A blended fabric dyed black in uniform depth of shade is obtained.

EXAMPLE 4

200 g. of a fabric consisting of a blend of Lycra and nylon 6.6 fibers are pretreated for 30 minuted at 90.degree.-95.degree. C. with 0.2 g of 4,4'-dichloro-2'-(3", 4"-dichlorophenylureido)-diphenylether-2-sulfonic acid in the presence of 0.5 ml. of 40 percent acetic acid in 1,000 ml. of water.

The blended fabric is then dyed in a fresh bath containing 3 g. of the same dyestuff as is employed in Example 1, 0.5 ml. of 40 percent acetic acid, and 40 ml. of benzyl alcohol in 1,000 ml. of water for 1 hour at 50.degree. C. The temperature of the dye bath is subsequently raised to 90.degree.-95.degree. C. and maintained for 1 hour.

The fabric is thereby dyed in a blue shade of very satisfactory uniformity of depth.

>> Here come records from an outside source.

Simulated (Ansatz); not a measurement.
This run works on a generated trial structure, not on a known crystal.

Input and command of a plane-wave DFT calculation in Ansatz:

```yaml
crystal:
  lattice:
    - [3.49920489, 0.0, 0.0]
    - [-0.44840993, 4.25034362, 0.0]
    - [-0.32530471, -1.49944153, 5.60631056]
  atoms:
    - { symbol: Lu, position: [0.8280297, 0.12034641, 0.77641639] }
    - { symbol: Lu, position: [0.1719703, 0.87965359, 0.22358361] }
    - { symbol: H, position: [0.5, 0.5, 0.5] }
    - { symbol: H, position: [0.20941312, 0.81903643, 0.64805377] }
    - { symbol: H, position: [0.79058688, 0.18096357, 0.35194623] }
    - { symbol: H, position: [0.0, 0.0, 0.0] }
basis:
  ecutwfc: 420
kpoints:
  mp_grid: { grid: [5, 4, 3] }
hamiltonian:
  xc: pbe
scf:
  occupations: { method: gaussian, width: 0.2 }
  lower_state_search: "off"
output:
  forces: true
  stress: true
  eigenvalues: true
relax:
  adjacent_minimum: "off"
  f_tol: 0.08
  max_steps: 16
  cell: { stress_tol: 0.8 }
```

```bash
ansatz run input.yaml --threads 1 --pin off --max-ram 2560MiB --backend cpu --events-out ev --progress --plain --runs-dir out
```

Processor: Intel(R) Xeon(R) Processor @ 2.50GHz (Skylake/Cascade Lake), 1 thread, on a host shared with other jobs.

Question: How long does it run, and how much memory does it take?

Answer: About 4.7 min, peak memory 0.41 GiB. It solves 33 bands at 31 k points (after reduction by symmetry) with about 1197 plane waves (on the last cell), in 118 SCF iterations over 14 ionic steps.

Similarly, a fabric dyed in red shade of very uniform depth is obtained by repeating Example 4, but using therein as dye 3 g. of the dyestuff of the formula ##SPC4##

By repeating the procedure described in the above Example but using 20 ml. of benzyl alcohol instead of 40 ml. a red dyeing on the blended fabric is obtained, in which the polyurethane and the nylon fibers are both dyed the same depth of shade.

EXAMPLE 5

200 g. of fabric consisting of a blend of Lycra and nylon 6.6 fibers are pretreated for 30 minutes at 90.degree.-95.degree. C, with 10 g. of a condensation product from naphthalene-2-sulfonic acid and formaldehyde in the presence of 0.5 ml of 40 percent acetic acid in 1,000 ml of water.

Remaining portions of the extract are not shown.